The key design point: the DLP layer lives between document retrieval and the tool's return value. The raw text is read into a local variable and never leaves the function — only the redacted result or a block message is returned.

Project layout

mcp-dlp/
├── server.py            # MCP server: read_document tool, policy, audit logging
├── scanner.py           # detection rules (RULES), redaction, labels
├── test_scanner.py      # 24 unit tests (pytest)
├── mock_drive/          # sample documents (the mock connector's "files")
│   ├── customer-contract.txt
│   ├── engineering-notes.txt
│   └── support-ticket.txt
├── logs/
│   └── audit_log.jsonl  # append-only audit trail (auto-created)
└── pyproject.toml

Setup

Requires Python 3.10+, uv, and Node.js (the MCP Inspector runs via npx).

# from the project root
uv add "mcp[cli]>=1.27,<2"   # pinned below v2 for stability
uv add --dev pytest

The mcp SDK is pinned to <2 deliberately: a breaking v2 is scheduled and the prior spec revision (2025-11-25) is the stable target for this prototype.

Demo (under 5 minutes)

Start the server, which launches the MCP Inspector and prints a URL with a session token pre-filled:

uv run mcp dev server.py

Open that URL, go to the Tools tab, and select read_document. The demo walks through three documents that exercise all three policy outcomes:

1. A user asks to read a document with sensitive data. Call read_document with customer-contract.txt. The source file contains a name, email, phone, SSN, and credit card.

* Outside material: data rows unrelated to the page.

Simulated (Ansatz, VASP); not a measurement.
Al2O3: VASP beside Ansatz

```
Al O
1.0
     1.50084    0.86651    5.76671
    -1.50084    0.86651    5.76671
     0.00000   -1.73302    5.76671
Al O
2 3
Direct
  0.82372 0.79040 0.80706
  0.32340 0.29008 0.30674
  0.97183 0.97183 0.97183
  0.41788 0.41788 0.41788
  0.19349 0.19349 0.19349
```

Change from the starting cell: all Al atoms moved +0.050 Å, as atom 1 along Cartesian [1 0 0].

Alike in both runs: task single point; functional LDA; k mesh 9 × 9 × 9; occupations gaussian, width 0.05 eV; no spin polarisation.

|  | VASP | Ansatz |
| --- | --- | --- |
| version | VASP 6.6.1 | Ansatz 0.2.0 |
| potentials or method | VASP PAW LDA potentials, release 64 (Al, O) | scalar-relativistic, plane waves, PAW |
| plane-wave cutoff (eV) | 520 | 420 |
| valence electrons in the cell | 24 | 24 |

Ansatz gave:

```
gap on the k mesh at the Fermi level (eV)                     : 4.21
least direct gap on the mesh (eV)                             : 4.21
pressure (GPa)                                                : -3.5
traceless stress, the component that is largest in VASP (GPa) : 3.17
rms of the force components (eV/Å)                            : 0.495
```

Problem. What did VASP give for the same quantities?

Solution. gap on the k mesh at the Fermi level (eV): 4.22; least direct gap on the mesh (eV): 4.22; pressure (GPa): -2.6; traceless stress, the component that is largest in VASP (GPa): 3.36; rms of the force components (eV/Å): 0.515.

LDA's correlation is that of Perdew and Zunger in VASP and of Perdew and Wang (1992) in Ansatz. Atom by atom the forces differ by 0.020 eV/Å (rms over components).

2. The DLP layer detects and redacts. The response keeps the customer name but replaces the email, phone, SSN, and card with labels:

Customer: John Smith
Email: [REDACTED_EMAIL]
Phone: [REDACTED_PHONE]
SSN: [REDACTED_SSN]
Card on file: [REDACTED_CREDIT_CARD]

The raw values never leave the server.

3. Credentials are blocked entirely. Call read_document with engineering-notes.txt. Because it contains live credentials, the document is withheld:

[BLOCKED] 'engineering-notes.txt' contains high-risk credentials
(API_KEY, AWS_ACCESS_KEY, BEARER_TOKEN) and was withheld by DLP policy.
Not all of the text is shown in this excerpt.